For those of you interested in voter intention polls, the latest results from YouGov for the Sunday Times are as follows: Con: 33%; Lab: 39; UKIP: 12%; Lib Dem: 10%. Since this website launched last month, we have been tweeting the daily polling results on most evenings. These results have barely moved during that time.
But beneath those headline figures lies a whole host of more detailed, and rather more interesting results: voting intention by region (we’re doing best in the South excluding London at 15%; worst in Scotland at 2%); voting intention by 2010 vote (84% of Labour voters in 2010 intend to vote Labour again, versus just 39% of Liberal Democrat supports who would still vote Lib Dem – good news for those of you campaigning in Liberal seats).

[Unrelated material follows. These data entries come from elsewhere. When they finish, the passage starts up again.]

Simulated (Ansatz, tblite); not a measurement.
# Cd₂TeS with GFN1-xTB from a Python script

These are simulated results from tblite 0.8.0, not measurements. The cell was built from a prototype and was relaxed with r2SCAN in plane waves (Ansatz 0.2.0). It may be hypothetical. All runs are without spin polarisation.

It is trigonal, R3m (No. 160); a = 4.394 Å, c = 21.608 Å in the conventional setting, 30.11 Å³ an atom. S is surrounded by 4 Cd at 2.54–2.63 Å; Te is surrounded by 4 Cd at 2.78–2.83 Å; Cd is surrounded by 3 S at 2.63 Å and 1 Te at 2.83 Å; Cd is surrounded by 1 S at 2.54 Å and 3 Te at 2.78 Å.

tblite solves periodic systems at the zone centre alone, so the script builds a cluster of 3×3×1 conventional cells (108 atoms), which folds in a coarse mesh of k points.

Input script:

And by age. In the poll taken over 14th & 15th November (ie last Thursday and Friday), only 4% of those in the 18-24% age bracket were thinking of voting UKIP, rising steadily to 15% of those aged 60+.
Voting intention / age |
18-24 |
25-39 |
40-59 |
60+ |
Conservative |
33 |
24 |
32 |
40 |
Labour |
32 |
45 |
44 |
31 |
Liberal Democrat |
23 |
13 |
6 |
9 |
UKIP |
4 |
10 |
13 |
15 |
Would not vote |
20 |
10 |
6 |
3 |
Don’t know |
16 |
15 |
13 |
17 |
It is clear from these figures that if we want to advance in the polls and to secure wins at the ballot box, we must reach out to younger voters. And whilst it is also true that the largest percentage of non-voters are in that age bracket, it’s also true that four out of five 18-24 year olds intend to cast a vote.
Our headline policy, EU immigration, directly affects young voters. How many times have our leaders spoken on television, in newspaper interviews and during speeches, about the 1,000,000 British youngsters who are out of work thanks to an influx of unskilled immigration from across the Union? How many times has that mention of young people been in the abstract – talking about young people rather that to them?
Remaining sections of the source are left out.